This is where leadership, storytelling, and culture converge. A leader articulates a vision compelling enough that others want to help build it. Culture emerges from how the team moves toward that vision together. I've come to see frequency as the invisible bonds that enable unified movement, while culture manifests as the visible behaviors that signal whether those bonds exist.
I can detect frequency — or its absence — almost immediately. When joining companies, I've skimmed Slack histories that instantly revealed whether teams were aligned or fractured. Without frequency, communication becomes talking past each other, passive-aggressive positioning, and corporate jargon masking what people really mean. There's no humility, no changing of minds, no meeting in the middle. It's repellent.
The Body Knows
Job interviews are perfect frequency tests. Pay attention to your physical response during these conversations. Notice the language used, the conversational rhythm, whether ideas flow naturally or feel forced.

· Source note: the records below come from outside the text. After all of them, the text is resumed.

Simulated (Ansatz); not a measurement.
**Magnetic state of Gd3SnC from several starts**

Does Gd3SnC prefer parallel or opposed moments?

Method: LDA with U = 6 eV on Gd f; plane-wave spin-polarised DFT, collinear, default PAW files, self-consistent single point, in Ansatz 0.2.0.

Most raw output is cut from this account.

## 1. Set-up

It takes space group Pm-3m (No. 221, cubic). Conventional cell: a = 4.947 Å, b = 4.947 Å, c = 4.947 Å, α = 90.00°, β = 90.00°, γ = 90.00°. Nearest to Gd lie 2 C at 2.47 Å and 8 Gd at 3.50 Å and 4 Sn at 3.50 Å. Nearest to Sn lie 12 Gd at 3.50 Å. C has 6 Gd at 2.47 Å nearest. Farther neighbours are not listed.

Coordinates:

Are you genuinely present or performing from a script? Do you feel drawn to these people or merely tolerant of them? The body registers frequency before the conscious mind can articulate it.
Before any new professional relationship, the fundamental question is: what wavelength are we on? What do we truly value? How will we show up for each other when things get difficult?
Time invested in aligning frequency pays exponential returns, because without it, there's no foundation for meaningful conversation, let alone collaboration.
Frequency in Action
At a past job, I joined to evolve their brand identity — an organization with complex history and wounds from previous failed partnerships. Their skepticism wasn't personal; it was earned through disappointment. Most people in tech organizations have limited understanding of brand building, making change especially challenging. I knew that success wouldn't come from brilliant ideas alone. We needed to establish frequency first.
Instead of immediately presenting solutions, I spent months having conversations and creating space for people to voice their concerns. I listened for the fears beneath the resistance: that I would impose my vision without understanding their reality, make changes that disrupted their work, and then disappear, leaving them worse than before.
I responded with concrete examples and clear processes, showing where opportunities were hidden rather than claiming to have all the answers. In meetings, I explicitly invited better approaches: "This isn't about my vision and my ideas. It's about the best idea. If someone has a better approach, write it. Present it. Let's talk about it."
The presentation I gave to one hundred stakeholders wasn't just about what we would build, but about enrolling them in why it mattered — connecting our work to business outcomes and personal growth. I followed with countless one-on-ones, discussing everything from creative process to implementation challenges.
I knew frequency was developing when the most skeptical executives stopped attending oversight meetings. Their fears had been voiced and addressed. Their resistance had been respected rather than dismissed. They recognized they were working with someone who knew his shit front and back.
The project now had a fighting chance.
Within two years, this carefully cultivated frequency enabled work of exceptional quality and difficulty — work that pushed the company's vision forward and influenced every aspect of the business. What made me proudest wasn't the polished final product but the team that created it and what we collectively felt throughout the process.
The Heart of Frequency
At its most elemental level, frequency emerges from the ability to have genuine conversations. Can we talk without filters or masks? Can we discuss what troubles us, share ideas we're afraid of or obsessed with? Can we be vulnerable without performing vulnerability? Can we be real with each other?
This authentic exchange is both the foundation and the reinforcement of frequency. Real conversations can bring even skeptics into alignment, widening the circle of shared purpose.
The challenge is that this requires self-awareness and humility from all involved — qualities that seem increasingly rare in professional environments.
The deeper I go in my career, the less I see these values practiced consistently. People resort to masks and performance because that's what their experience has taught them. Perhaps they've only been rewarded for playing politics rather than doing good work. Perhaps previous vulnerability was met with judgment rather than acceptance. Now authenticity feels too risky.
The path toward better collaboration doesn't start with new methodologies or frameworks. It begins with creating conditions where people can find their shared frequency — where they can drop the performance and remember what it feels like when work transcends transaction and becomes transformation.
If you want to build something that matters, start by tuning in. Everything else follows.